Regarding these pieces

> The PROT_SEAL bit in prot field of mmap(). When present, it marks
> the map sealed since creation.

OpenBSD won't be doing this.  I had PROT_IMMUTABLE as a draft.  In my
research I found basically zero circumstances when you userland does
that.  The most common circumstance is you create a RW mapping, fill it,
and then change to a more restrictve mapping, and lock it.

There are a few regions in the addressspace that can be locked while RW.
For instance, the stack.  But the kernel does that, not userland.  I
found regions where the kernel wants to do this to the address space,
but there is no need to export useless functionality to userland.

OpenBSD now uses this for a high percent of the address space.  It might
be worth re-reading a description of the split of responsibility regarding
who locks different types of memory in a process;
- kernel (the majority, based upon what ELF layout tell us),
- shared library linker (the next majority, dealing with shared
  library mappings and left-overs not determinable at kernel time),
- libc (a small minority, mostly regarding forced mutable objects)
- and the applications themselves (only 1 application today)

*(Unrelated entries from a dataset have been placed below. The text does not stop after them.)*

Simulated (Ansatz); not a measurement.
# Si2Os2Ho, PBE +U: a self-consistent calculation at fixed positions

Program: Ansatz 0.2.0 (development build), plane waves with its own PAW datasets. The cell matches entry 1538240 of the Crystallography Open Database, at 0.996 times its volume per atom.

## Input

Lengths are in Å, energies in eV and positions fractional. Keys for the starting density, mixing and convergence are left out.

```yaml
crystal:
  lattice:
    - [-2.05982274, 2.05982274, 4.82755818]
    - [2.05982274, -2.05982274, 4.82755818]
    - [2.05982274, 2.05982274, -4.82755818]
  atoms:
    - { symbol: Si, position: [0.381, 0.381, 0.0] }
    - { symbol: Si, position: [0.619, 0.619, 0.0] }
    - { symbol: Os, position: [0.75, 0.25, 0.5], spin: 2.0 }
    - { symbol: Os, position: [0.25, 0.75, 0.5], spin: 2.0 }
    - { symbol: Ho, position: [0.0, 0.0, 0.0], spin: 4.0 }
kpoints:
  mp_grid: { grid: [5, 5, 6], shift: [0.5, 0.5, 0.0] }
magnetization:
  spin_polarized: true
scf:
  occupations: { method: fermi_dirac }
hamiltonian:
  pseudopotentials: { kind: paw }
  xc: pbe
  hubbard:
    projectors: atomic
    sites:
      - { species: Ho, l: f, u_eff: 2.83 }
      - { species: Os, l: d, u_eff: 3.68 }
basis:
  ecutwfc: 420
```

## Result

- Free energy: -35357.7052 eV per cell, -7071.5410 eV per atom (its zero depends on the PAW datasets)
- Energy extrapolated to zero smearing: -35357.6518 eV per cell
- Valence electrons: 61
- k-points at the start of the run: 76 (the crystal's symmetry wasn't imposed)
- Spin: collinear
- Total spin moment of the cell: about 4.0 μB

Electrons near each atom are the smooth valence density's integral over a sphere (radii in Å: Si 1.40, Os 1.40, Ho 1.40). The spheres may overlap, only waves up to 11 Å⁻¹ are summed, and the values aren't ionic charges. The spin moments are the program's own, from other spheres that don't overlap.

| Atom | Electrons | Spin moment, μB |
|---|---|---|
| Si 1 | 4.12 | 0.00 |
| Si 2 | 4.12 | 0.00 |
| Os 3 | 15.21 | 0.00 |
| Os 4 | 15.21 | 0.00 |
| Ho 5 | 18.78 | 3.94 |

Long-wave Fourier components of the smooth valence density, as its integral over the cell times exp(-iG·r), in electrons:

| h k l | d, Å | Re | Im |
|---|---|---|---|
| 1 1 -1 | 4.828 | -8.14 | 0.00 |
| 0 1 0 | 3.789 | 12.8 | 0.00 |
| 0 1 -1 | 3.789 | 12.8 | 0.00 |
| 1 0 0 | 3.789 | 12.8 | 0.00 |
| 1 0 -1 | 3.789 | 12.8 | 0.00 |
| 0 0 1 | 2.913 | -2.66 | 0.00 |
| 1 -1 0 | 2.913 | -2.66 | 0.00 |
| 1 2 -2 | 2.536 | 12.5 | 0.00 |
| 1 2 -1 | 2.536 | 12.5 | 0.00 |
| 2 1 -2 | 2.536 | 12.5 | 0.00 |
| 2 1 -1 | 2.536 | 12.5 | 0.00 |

    https://lwn.net/Articles/915662/

> The MAP_SEALABLE bit in the flags field of mmap(). When present, it marks
> the map as sealable. A map created without MAP_SEALABLE will not support
> sealing, i.e. mseal() will fail.

We definately won't be doing this.  We allow a process to lock any and all
it's memory that isn't locked already, even if it means it is shooting
itself in the foot.

I think you are going to severely hurt the power of this mechanism,
because you won't be able to lock memory that has been allocated by a
different callsite not under your source-code control which lacks the
MAP_SEALABLE flag.  (Which is extremely common with the system-parts of
a process, meaning not just libc but kernel allocated objects).

It may be fine inside a program like chrome, but I expect that flag to make
it harder to use in libc, and it will hinder adoption.